Question

e\(^A\) denotes the exponential of a square matrix A. Suppose \( \lambda \) is an eigenvalue and \( \mathbf{v} \) is the corresponding eigen-vector of matrix A. Consider the following two statements: Statement 1: e\(^\lambda\) is an eigenvalue of e\(^A\). Statement 2: \( \mathbf{v} \) is an eigen-vector of e\(^A\). Which one of the following options is correct?
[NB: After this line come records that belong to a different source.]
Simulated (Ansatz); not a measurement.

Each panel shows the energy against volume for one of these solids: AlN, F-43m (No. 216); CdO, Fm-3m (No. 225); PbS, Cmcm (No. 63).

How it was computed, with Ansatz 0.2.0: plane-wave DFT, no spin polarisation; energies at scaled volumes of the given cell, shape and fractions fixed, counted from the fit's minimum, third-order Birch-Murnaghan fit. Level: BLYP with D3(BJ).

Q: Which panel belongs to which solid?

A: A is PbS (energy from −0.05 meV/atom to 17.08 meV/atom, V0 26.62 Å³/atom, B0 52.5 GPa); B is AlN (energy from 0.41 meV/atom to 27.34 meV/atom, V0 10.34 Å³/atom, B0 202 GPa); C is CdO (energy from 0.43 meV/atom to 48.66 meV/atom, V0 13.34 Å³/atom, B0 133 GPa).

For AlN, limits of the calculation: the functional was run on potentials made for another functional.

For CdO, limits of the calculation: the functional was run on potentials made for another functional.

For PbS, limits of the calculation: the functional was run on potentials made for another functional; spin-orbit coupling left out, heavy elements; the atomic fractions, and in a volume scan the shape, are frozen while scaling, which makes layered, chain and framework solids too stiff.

• A. Statement 1 is true and statement 2 is false.
• B. Statement 1 is false and statement 2 is true.
• C. Both the statements are correct.
• D. Both the statements are false.

Hint:

For a matrix exponential \( e^A \), if \( \lambda \) is an eigenvalue of \( A \), then \( e^\lambda \) is an eigenvalue of \( e^A \), and the eigenvectors remain the same.

Answer 1

The Correct Option is C

Step 1: Understanding the eigenvalue and eigenvector properties for matrix exponentials.
For a matrix \( A \) with eigenvalue \( \lambda \) and corresponding eigenvector \( \mathbf{v} \), the following properties hold:
- Statement 1: If \( A \mathbf{v} = \lambda \mathbf{v} \), then it can be shown that \( e^A \mathbf{v} = e^\lambda \mathbf{v} \). Thus, \( e^\lambda \) is indeed an eigenvalue of \( e^A \). Therefore, Statement 1 is true.
- Statement 2: Since \( \mathbf{v} \) is an eigenvector of \( A \), it is also an eigenvector of \( e^A \) with eigenvalue \( e^\lambda \), as shown in Statement 1. Therefore, Statement 2 is also true.
Step 2: Conclusion.
Both statements are correct, so the correct answer is (C).